The journey with Whitman is perpetual, but to continue with him means we also return. Since Whitman offers “words of a questioning,” we are encouraged to revise as we reflect.
I first called upon this passage as an epigraph to my senior thesis in college, which made no other reference to Whitman. I assumed Whitman’s words were “omniverous” enough (so he describes them in the lines immediately preceding) to initiate what I had hoped to say about James Joyce as a cultural critic in his fiction. Whitman’s verb “indicate” suggests the writer’s semiotic power. The words index the world.
When I returned in graduate school, this time to study Whitman at length, I noticed anew the distinction the poet advances between artful objects made and the worlds of their making. The passage includes a questioning of the very image-making enterprise at work in “this printed and bound book,” begun most famously with an engraving from a well-taken daguerreotype. I had my mind’s eye then on Whitman’s photographic poetics. The reflexive questioning in this passage moves the reader into the mode of rethinking, just as one could move a daguerreotype from positive to negative image with a shift of the hand. We indicate reality in our representational forms, but we also loose related parts of the world, body and mind, in the process.

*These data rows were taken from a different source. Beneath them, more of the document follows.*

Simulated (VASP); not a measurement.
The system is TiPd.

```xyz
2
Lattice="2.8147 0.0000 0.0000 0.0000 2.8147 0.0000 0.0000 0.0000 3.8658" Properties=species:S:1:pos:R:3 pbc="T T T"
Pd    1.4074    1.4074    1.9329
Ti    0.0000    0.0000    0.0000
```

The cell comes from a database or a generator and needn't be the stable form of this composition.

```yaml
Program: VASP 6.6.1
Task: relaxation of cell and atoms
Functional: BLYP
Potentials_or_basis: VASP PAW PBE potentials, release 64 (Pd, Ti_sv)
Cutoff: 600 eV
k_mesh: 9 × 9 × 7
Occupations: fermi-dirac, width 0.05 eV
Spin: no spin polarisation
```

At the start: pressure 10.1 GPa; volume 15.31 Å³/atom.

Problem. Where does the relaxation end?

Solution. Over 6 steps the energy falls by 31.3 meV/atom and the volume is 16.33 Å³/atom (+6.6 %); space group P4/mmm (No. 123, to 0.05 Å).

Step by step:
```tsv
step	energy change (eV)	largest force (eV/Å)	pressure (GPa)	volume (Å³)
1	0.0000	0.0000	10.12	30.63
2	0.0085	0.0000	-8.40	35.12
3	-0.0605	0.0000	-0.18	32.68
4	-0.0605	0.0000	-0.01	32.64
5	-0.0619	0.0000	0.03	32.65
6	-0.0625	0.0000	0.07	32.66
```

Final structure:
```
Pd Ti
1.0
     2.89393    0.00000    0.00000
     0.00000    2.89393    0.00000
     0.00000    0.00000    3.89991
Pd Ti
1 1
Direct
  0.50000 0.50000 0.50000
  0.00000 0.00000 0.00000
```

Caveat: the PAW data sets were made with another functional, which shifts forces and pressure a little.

Every way of seeing, as the rhetorician Kenneth Burke put it, is a way of not seeing. More recently, I have returned to Whitman’s lines in order to glean for my students rich examples of rhetorical structures. Parataxis, anaphora, and isocolon are well known in Whitman, and here these figures of repetition are vivid and vital. Here, too, the figures antithesis, aporia, and auxesis amplify and parallel tensions implicated in Whitman’s compressed rhetorical questioning, or erotema. The repeated ellipses, which elsewhere in the poem tend to pause or join, are here signs of displacement and suggest a measure of distance. They mark the doubt in the questions that follow.
But the answers? Whitman himself returned and revised, of course, and will later admonish and yet encourage in one of the revisions of this poem (what would later become section 38), calling his pupils forward: Continue your annotations, continue your questionings.